Skip to content

paulhuggett/icubaby

Repository files navigation

icubaby

A C++ Baby Library to Immediately Convert Unicode. The icubaby library offers a portable, header-only, dependency-free, library for C++ 17 or later. Fast, minimal, and easy to use for converting sequences of text between any of the Unicode UTF encodings. It does not allocate dynamic memory and neither throws nor catches exceptions.

icubaby is in no way related to the International Components for Unicode library and has no connection to any Intensive Care Unit!

Status

Category Badges
License License: MIT
Continuous Integration CI Build & Test Documentation Status
Static Analysis Quality Gate Status Codacy Badge CodeQL Microsoft C++ Code Analysis Coverity
Runtime Analysis Fuzz Test codecov
OpenSSF OpenSSF Scorecard OpenSSF Best Practices

Introduction

C++ 17 deprecated the standard library's <codecvt> header file which contained its unicode conversion facets. Those features weren’t easy to use correctly but without them code is forced to look to other libraries. icubaby is such a library that fulfills the role of converting between the expressions of Unicode. It is simple to use and exceptionally simple to integrate into a project.

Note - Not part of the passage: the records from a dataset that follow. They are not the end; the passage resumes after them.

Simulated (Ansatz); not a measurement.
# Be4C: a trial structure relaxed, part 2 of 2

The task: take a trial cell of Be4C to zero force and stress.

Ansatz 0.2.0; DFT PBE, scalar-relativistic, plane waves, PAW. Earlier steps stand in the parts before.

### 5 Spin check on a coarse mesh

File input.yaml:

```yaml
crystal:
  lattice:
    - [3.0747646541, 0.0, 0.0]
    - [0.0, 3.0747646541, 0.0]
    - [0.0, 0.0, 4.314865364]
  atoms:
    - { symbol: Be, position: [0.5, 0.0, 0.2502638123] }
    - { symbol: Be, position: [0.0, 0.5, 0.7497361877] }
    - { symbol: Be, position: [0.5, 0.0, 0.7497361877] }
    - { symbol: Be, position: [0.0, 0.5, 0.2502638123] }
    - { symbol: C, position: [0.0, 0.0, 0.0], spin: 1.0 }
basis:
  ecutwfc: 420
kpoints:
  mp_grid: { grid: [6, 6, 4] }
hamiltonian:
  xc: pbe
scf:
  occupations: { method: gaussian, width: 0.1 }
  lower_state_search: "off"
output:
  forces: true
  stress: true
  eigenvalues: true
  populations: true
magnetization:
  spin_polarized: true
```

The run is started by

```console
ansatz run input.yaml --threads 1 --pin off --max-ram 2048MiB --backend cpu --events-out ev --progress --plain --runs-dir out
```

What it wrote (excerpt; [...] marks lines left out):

The library offers an API which converts to and from UTF-8, UTF-16, or UTF-32 encodings. It can also consume a byte stream of where an optional byte order mark at the start of the stream identifies both the source encoding and byte-order.

Installation

icubaby is entirely contained within a single header file. Installation can be as simple as copying that file (include/icubaby/icubaby.hpp) into your project. It has no dependencies and self-configures to your environment.

Usage

Check out the project documentation: https://paulhuggett-icubaby.readthedocs.io/en

icubaby uses four different types to express the different Unicode encodings that it supports:

Type Meaning
std::byte Encoding and byte-order is determined by the stream byte order mark
icubaby::char8 UTF-8. icubaby::char8 is defined as char8_t when the native type is available and char otherwise
char16_t UTF-16 host-native endian
char32_t UTF-32 host-native endian

There are three ways to use the icubaby library depending on your needs:

  1. C++ 20 range adaptor
  2. Output Iterator interface
  3. Converting one code-unit at a time

1. C++ 20 Range Adaptor

C++ 20 introduced the ranges library for composable and less error-prone interaction with iterators and containers. In icubaby, we can transform a range of input values from one Unicode encoding to another using a single range adaptor:

auto const in = std::array{char32_t{0x1F600}};
auto r = in | icubaby::views::transcode<char32_t, char16_t>;
std::vector<char16_t> out;
std::ranges::copy(r, std::back_inserter(out));

This code converts a single Unicode code-point 😀 (U+1F600 GRINNING FACE) from UTF-32 to UTF-16 and will copy two UTF-16 code-units (0xD83D and 0xDE00) into the out vector.

auto const in = std::array{std::byte{0xFE}, std::byte{0xFF}, std::byte{0x00},
                           std::byte{'A'},  std::byte{0x00}, std::byte{'b'}};
auto r = in | icubaby::views::transcode<std::byte, icubaby::char8>;
std::vector<icubaby::char8> out;
std::ranges::copy(r, std::back_inserter(out));

This snippet converts “Ab” (U+0041 LATIN CAPITAL LETTER A), (U+0042 LATIN SMALL LETTER B) from big-endian UTF-16 to UTF-8.

See the C++20 Range Adaptor documentation for more details.

2. The Output Iterator Interface

auto const in = std::vector{char8_t{0xF0}, char8_t{0x9F}, char8_t{0x98}, char8_t{0x80}};
std::vector<char16_t> out;
icubaby::t8_16 t;
auto it = icubaby::iterator{&t, std::back_inserter (out)};
for (auto cu: in) {
  *(it++) = cu;
}
it = t.end_cp (it);

The icubaby::iterator<> class offers a familiar output iterator for using a transcoder. Each code unit from the input encoding is written to the iterator and this writes the output encoding to a second iterator. This enables use to use standard algorithms such as std::copy with the library.

3. Converting One Code-Unit at a Time

Let’s try converting a single Unicode emoji character 😀 (U+1F600 GRINNING FACE) expressed as four UTF-8 code units (0xF0, 0x9F, 0x98, 0x80) to UTF-16 (where it is the surrogate pair 0xD83D, 0xDE00).

std::vector<char16_t> out;
auto it = std::back_inserter (out);
icubaby::t8_16 t;
for (auto cu: {0xF0, 0x9F, 0x98, 0x80}) {
  it = t (cu, it);
}
it = t.end_cp (it);

The out vector will contain a two UTF-16 code units 0xD83D and 0xDE00. See the explicit conversion documentation for more details.